Chapter 8 Special Conditions for Collection of Waste Metal  

§ 104.  Waste Metal

  Waste Metal means the waste mainly consisting of pure ferrous or non-ferrous metals or alloys thereof. A detailed list of waste metal shall be established by a regulation of the minister in charge of the policy sector in accordance with the list of waste prepared on the basis of subsection 4 of § 2 of this Act.

§ 105.  Restriction on buying up waste metal

 (1) It is prohibited to buy up metal objects as waste if the objects are of obvious artistic or historical value.

 (2) Electrical wires and cable may be bought up as waste only from network operators holding legal market licences, telecommunications network operators holding activity licences or undertakings holding environmental protection permits whose lawful activities produced the waste.
[RT I, 21.12.2019, 1 – entry into force 01.01.2020]

 (3) Traffic signs and road signs, metal covers of underground utilities and railroad rails may be bought up as waste only from undertakings holding activity licences for road management work, railway infrastructure managers or undertakings holding environmental protection permits whose lawful activities result in the production of such waste.
[RT I, 21.12.2019, 1 – entry into force 01.01.2020]

 (4) Motor vehicles or essential parts thereof may be bought up from persons as waste only on the basis of a certificate concerning the deletion of the vehicle from the register issued by the Transportation Administration or a person authorised thereby or from undertakings holding an environmental protection permit whose lawful activities result in the production of such waste.
[RT I, 10.12.2020, 1 – entry into force 01.01.2021]

 (5) The restrictions provided for in subsections 2–4 of this section do not apply to the sale of waste metal acquired in the course of supervision by the supervision authority or local government.

§ 106.  Documentation concerning buying up of waste metal

 (1) A person who for the purpose of further commercial distribution and recovery collects and transports waste metal produced and transferred by other persons (hereinafter collector of waste metal) and the person transferring the waste metal shall prepare a document concerning the buying up of the waste metal which shall be signed by both parties and, in addition to other requisite information provided by legislation, shall set out:
 1) the registry code or personal identification code and residence or seat of the person transferring the waste metal;
 2) a brief description of the waste metal, the type and amount thereof and, in the case of a motor vehicle, also the type, mark, chassis number and colour thereof;
 3) the registration number of the vehicle used for delivering the waste metal;
 4) the value of the waste metal.

 (2) At least one signed original of a document specified in subsection 1 of this section remains with the collector of waste metal.

 (3) A collector of metal waste shall preserve a document specified in subsection 1 of this section for five years and ensure protection of the personal data.
[RT I, 13.03.2019, 2 – entry into force 15.03.2019]

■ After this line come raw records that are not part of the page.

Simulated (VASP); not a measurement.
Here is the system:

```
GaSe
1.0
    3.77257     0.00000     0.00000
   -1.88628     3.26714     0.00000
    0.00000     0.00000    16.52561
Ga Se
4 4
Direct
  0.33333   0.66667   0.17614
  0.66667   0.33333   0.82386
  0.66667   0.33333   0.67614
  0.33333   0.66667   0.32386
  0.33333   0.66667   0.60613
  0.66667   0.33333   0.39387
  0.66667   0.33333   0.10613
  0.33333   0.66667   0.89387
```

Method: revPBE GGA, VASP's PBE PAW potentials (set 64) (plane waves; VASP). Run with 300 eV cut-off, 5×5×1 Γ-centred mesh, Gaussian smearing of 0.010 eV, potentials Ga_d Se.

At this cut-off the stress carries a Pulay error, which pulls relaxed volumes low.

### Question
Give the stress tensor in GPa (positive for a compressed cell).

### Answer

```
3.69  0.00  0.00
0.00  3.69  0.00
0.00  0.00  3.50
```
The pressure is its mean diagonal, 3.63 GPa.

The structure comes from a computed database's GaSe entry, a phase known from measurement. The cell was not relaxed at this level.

§ 107.  Settlement upon buying up waste metal

  Upon the buying-up of waste metal and commercial distribution of bought-up waste metal, the waste metal shall be paid for by way of a non-cash settlement in the form of a transfer from the bank account of the buyer to the bank account of the seller. Cash settlement upon the buying-up and further distribution of waste metal is prohibited.

Chapter 9 Transboundary Movement of Waste  

§ 108.  Transboundary movement of waste

 (1) Transboundary movement of waste shall be in accordance with international agreements of the Republic of Estonia which have entered into force and pursuant to the procedure provided in Regulation (EC) No 1013/2006 of the European Parliament and of the Council.
[RT I, 05.05.2021, 1 – entry into force 15.05.2021]

 (2) Hazardous waste and waste regulated by international agreements may be imported to, exported from and passed in transit through the territory of the Republic of Estonia on the basis of a permit for transboundary movement of waste (hereinafter transport permit) issued pursuant to the procedure provided for in Regulation 1013/2006/EC of the European Parliament and of the Council.
[RT I 2007, 19, 94 – entry into force 12.07.2007]

§ 1081.  Inspection plans for control of transboundary movement of waste

 (1) The Environmental Board and the Tax and Customs Board shall prepare inspection plans in conformity with Article 50(2a) of Regulation (EC) No. 1013/2006 of the European Parliament and of the Council.
[RT I, 10.07.2020, 2 – entry into force 01.01.2021]

 (2) The inspection plans specified in subsection 1 of this section shall be published on the website of the Environmental Board.
[RT I, 25.11.2016, 2 – entry into force 05.12.2016]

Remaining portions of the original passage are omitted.